Baku ready for meeting of Russian, Azerbaijani, Armenian FMs

Baku ready for meeting of Russian, Azerbaijani, Armenian FMs
# 09 February 2017 13:50 (UTC +04:00)

Baku stands ready to take part in the Moscow meeting of Russian, Azerbaijani and Armenian foreign ministers on the settlement of Armenia-Azerbaijan Nagorno-Karabakh conflict, Foreign Minister Elmar Mammadyarov told RIA Novosti.

The minister noted that no proposal has yet been made regarding the meeting’s date.

“When I was in Moscow, Sergey Lavrov proposed to hold a trilateral meeting of Russian, Azerbaijani and Armenian foreign ministers. I expressed my readiness. However, this meeting requires a coordinated schedule,” Mammadyarov said.

The Azerbaijani FM stressed that no party, except Armenia, is satisfied with the status quo.

“A few times at the meetings of the ministers with my participation, we were pretty close to break deadlock in the conflict. The problems on the negotiating table should gradually be cleaned up,” he said.

Mammadyarov regarded the presence of Armenian troops in Azerbaijani territory as a major obstacle to the conflict’s settlement.

“First of all I want to say that the soldiers just have to return to the barracks and then it will open up enormous opportunities. It’s a part of the plan,” he added.
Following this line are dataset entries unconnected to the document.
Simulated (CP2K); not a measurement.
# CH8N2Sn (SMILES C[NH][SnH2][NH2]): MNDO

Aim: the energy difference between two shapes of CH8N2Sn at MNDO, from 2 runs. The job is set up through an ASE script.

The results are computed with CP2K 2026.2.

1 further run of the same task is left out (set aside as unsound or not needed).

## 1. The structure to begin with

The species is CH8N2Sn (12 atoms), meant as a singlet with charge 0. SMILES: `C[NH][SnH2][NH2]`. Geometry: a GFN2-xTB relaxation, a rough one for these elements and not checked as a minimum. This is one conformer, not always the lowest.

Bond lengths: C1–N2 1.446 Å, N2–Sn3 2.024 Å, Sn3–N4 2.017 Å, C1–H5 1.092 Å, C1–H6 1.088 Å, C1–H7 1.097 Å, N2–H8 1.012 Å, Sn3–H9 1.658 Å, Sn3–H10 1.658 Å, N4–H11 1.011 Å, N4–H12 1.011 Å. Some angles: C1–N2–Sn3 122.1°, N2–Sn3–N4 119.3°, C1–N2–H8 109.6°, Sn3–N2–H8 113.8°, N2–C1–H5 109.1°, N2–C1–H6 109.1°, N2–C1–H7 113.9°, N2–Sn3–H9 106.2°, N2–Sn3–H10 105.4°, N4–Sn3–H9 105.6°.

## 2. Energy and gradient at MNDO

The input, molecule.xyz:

The Nagorno-Karabakh conflict entered its modern phase when the Armenian SRR made territorial claims against the Azerbaijani SSR in 1988.

A fierce war broke out between Azerbaijan and Armenia over the Nagorno-Karabakh region of Azerbaijan. As a result of the war, Armenian armed forces occupied some 20 percent of Azerbaijani territory which includes Nagorno-Karabakh and seven adjacent districts (Lachin, Kalbajar, Aghdam, Fuzuli, Jabrayil, Gubadli and Zangilan), and over a million Azerbaijanis became refugees and internally displaced people.

The military operations finally came to an end when Azerbaijan and Armenia signed a ceasefire agreement in Bishkek in 1994.

Dealing with the settlement of the Nagorno-Karabakh conflict is the OSCE Minsk Group, which was created after the meeting of the CSCE (OSCE after the Budapest summit held in Dec.1994) Ministerial Council in Helsinki on 24 March 1992. The Group’s members include Azerbaijan, Armenia, Russia, the United States, France, Italy, Germany, Turkey, Belarus, Finland and Sweden.

Besides, the OSCE Minsk Group has a co-chairmanship institution, comprised of Russian, the US and French co-chairs, which began operating in 1996.

Resolutions 822, 853, 874 and 884 of the UN Security Council, which were passed in short intervals in 1993, and other resolutions adopted by the UN General Assembly, PACE, OSCE, OIC, and other organizations require Armenia to unconditionally withdraw its troops from Nagorno-Karabakh.